If you’ve ever tried to use the University of Toronto’s website, you know that searching for information can often be like looking for a needle in a proverbial haystack. Narrowing your search to what you need can be confusing and exhausting.

Students, faculty, and curious web surfers everywhere will be happy to know there is a team working long, hard hours to revamp utoronto.ca.

The website, a preview version which is viewable from campus computers or within the U of T network, is characterized by bright colours, an airy design, and an exceptionally user-friendly structure. Equipped with a new Google-powered search engine that gives you the information you actually want, designers hope students will be able to find everything they need without giving up and calling the front desk. Although the images on the site are not final, they give you a clear idea of what’s to come.

“[The current site is] especially hard to navigate and find information,” opined second-year linguistics major Mera Nirmalan-Nathan. “It needs a more refined search engine that doesn’t just pile everything in front of you that has the keyword you type in. Trying to find administrative information in first year was like trying to find a book in Robarts without using the catalogue.”

With the appropriate slogan of “Find, Get, Do,” a team of administration, students, staff, and departments, together with ad agency JWT Sauce, created a site that was geared toward U of T’s future student body.

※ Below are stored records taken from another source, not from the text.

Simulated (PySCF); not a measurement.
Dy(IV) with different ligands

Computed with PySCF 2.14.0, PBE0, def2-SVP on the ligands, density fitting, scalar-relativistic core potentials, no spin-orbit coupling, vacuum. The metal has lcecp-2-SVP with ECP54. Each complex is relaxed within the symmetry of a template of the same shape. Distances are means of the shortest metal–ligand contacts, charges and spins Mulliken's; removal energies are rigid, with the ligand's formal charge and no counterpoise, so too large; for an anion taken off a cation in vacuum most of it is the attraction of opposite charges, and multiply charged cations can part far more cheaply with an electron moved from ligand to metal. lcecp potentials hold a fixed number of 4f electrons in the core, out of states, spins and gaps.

Information is readily available and more obvious-athletic information is in the Athletics section of the site, and the same quick-to-find scheme goes on with Student Services, Administration, Academics, and the like making it that much easier to navigate and find what you are looking for.

“The site is more student-oriented and easier to use, and more in touch with the university’s new visual identity,” said Vicki Vokas of the Web Service Project Office, one of the head administrative directors of the project.

After surveying 6,400 students and getting input from faculty and staff the team started the architecture of the new site with students in mind. Using visibility testing, where students were observed navigating a test site, the designers were able to keep real usage patterns in mind for the redesign.

“[This is] keeping the university the way [students] think of the university, as well as keeping the site from being stale and dated,” said Marden Paul, director of strategic computing, who headed the project with Vokas. “A specific emphasis on content design, accessibility, and communication, allowed us to centre on particular issues and what is important, making sure everything is new with a lively dynamic.”

Vokas and Paul said they wanted to include all three campuses, to keep an outline of seasonality within the campus scope, and hope to add new and innovative communication techniques like podcasting, opportunities for students to experiment with images, and animation.

“The 2 a.m. pizza and coffee breaks were well worth it. The whole process is thrilling,” said Vokas. The duo is telling students to watch for it in upcoming weeks.